Corruption, NOT Drought, Is Worst Enemy to Our Farmers

By Koigi Wamwere

The subsidy the government gave to millers and maize importers to lower the price of unga from Sh140 to Sh90 for a two-kilo packet is not adequate to end the problem of rising food prices.

To begin with, the subsidy should have come with subsidies for other essential commodities such as wheat, cooking fat, bread and milk, as well as rent and school fees.

To be meaningful, food subsidies should go hand-in-hand with price controls, which make sure prices remain low and affordable for all Kenyans, especially those who earn little.

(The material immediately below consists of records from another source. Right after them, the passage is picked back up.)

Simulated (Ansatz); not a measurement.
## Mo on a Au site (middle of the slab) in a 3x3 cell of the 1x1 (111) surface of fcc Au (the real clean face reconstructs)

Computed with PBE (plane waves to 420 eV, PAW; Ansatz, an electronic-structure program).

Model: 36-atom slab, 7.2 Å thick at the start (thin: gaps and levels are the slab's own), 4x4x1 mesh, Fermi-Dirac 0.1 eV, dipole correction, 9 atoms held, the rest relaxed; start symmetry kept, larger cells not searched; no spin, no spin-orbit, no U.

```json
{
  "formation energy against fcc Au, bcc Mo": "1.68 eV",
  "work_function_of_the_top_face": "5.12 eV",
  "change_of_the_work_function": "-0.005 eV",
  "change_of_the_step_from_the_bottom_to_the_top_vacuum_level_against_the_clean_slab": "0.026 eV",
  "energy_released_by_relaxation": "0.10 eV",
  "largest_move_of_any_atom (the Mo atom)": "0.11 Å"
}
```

But there are those who argue that price controls are communistic, and should not be allowed in a free market economy. Yet I remember price controls were most effectively enforced by the colonial government that introduced capitalism in this country. Price controls are not incompatible with capitalism with a human face.

The truth is that except for most cruel governments, since the French Queen Marie Antoinette asked why peasants could not eat cake if there was no bread and the subsequent French Revolution, most governments will prefer price controls to anarchy, because without them, the majority that cannot afford food and other essentials will not hesitate to embrace a revolution rather than die of hunger. Given how important food is, how our farmers have not been able to grow enough and how persistent lack of enough food has been for the poor, such a subsidy should be permanent and not something temporarily we use to please voters during an election period.

In addition, food subsidies should also be considered together with farming necessities that make growing more food easier and increase production. That can easily bring down the prices.

There is little doubt that when there is more food, it gets cheaper and when scarce, it becomes more expensive. So to bring down prices of food, its supply must be increased through more efficient agriculture.

As it is now, Kenyans cannot increase food production because farmers cannot afford seeds, fertiliser, herbicides and to pay for professional advice increase their harvest. But on the other side, low food prices also discourage farmers from farming. Yet we know unless prices encourage farmers to grow food, the country will be forced to depend on imports, which will end up being more expensive. Unfortunately, if food imports are too cheap, say because they are subsidised, they risk destroying our agricultural sector, without which we cannot grow enough food or be self-reliant. The other reason why food security will not be easily achieved is because powerful leaders and civil servants take grain from strategic grain reserve and sell it to other countries at a higher price.

Because of food shortage caused by drought and inadequate rainfall, the solution to it relies on the Biblical economics of Joseph, when grains from good harvests are stored and used to feed the nation during the lean years of drought. When leaders of a nation refuse to plan food production, its storage and distribution during the hard times, lack of food is inevitable.

In deed, lack of planning of our economy and agriculture is the biggest hindrance to growth in this country. Yet we refuse to address it because we are too busy stealing from our economy that we should otherwise have been very busy developing.

Ultimately, the main reason why we have food shortage is corruption, which disposes maize reserve, wheat and other grains, whose purpose is to feed the nation during the hard times. Corruption is infact a greater cause of famine than drought. Notwithstanding that we all know how dangerous corruption is, it continues to envelop all our food related projects.

For instance, in the 70s, Kenya set up Ken-Ren Chemical And Fertiliser Company. Although we continue to pay for it to date, it never produced any fertiliser. This factory did not take off because it was a project meant to enrich those who built it.

Before the fertiliser factory, we had a Guaranteed Minimum Returns project, which encouraged farmers to continue growing food and other crops because, even when there was drought, farmers always got a minimum return that allowed them to always go back to farming. Unfortunately, this fertiliser project was killed by corruption, in instances where briefcase farmers were paid for crops they never grew anywhere.

Right now, there is an irrigation scheme project called Galana Kulaku that is taking billions of shillings without producing maize to its projected estimates.

Unless we eliminate bad leadership and corruption, and restore permanent price controls that will prevent anyone from making billions out of hungry people, Kenyans will never be liberated from food insecurity.